We measured the learning behavior patterns of learners during the first 30 days. We use a vector to represent the learner’s learning status in the first 30 days, \(LS =(LS_1, LS_2, \cdots , LS_i, \cdots , LS_{30})\), where \(LS_i\) represents the learning status of the learner on the ith day.

The vector representation of each learner’s learning status can be divided into several learning status subsegments. For example, if a learner’s learning status of [T, T, T, F, F, T, T, F, F, F, F, T, T, T, T, F, T, F, T, F, F, T, F, T, T, T, F, T, F, T], can be divided into [T, T], [T, F, F, T, T, F], [F, F], [F, T, T, T, T, F], [T], [F, T], [F, F, T, F, T], [T, T], [F], [T, F, T]. Among them, only one day’s learning status subsegment is recorded as a discontinuous learning status subsegment, and multiple days of learning status is recorded as continuous learning status. The segmented learning status is valid in one day or several consecutive days.

For different learner-courses, we define three cases of learning status segments:

Definition 2

If \(A < B\), it is recorded as less than the count, if \(A = B\), it is recorded as equal to the count, if \(A > B\), it is recorded as more than the count, where A represents the number of continuous learning status segments, and B represents the number of discontinuous learning status segments.

We counted the cases in the above three cases, as shown in Fig. 1. Yellow represents the retained learners, blue represents the dropout learners. The horizontal axis represents the three cases, and the vertical axis represents the learner-course data statistics. It can be seen from Fig. 1 that the continuous learning status segment of most learners is larger than the discontinuous learning status segment, which also exists in the retained and dropout learners. Therefore, we believe that most MOOC learners prefer to keep continuous learning status.

Fig. 1
figure 1

Statistics of the learning status segments

The above content describes the two situations of learning state and analyzes the local correlation of learning behaviors. Next, we define the transformation of learning:

Definition 3

If the learning status of the second day is the same as that of the first day, it is recorded as the same status transfer. If the learning status of the second day is different from that of the first day, it is recorded as a different status transformation.
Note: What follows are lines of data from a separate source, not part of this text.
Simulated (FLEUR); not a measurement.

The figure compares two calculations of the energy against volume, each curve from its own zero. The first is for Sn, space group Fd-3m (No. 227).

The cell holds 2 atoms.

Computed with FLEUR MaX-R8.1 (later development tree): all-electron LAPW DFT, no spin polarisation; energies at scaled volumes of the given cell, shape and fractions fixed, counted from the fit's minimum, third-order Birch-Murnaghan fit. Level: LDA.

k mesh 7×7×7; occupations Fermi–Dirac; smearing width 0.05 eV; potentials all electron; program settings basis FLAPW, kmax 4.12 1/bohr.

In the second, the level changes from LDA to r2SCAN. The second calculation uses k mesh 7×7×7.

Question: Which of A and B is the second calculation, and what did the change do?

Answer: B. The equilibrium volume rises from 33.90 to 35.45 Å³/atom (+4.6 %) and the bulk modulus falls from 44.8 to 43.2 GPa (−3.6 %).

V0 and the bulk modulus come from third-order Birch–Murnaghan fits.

We have calculated the learning status transition, as shown in Tables 1 and 2. From Tables 1 and 2, we find that the probability that the learning status of the second day is the same as that of the first day is very large. Therefore, learners tend to maintain the same learning status and behavior in the adjacent time.

Through the above statistics and analysis, we find that learners’ learning behaviors in consecutive days exhibit strong correlation, indicating that learners’ behaviors are locally correlated. However, in the real world, learners are affected by various external factors, which often affect their learning behavior for several consecutive days.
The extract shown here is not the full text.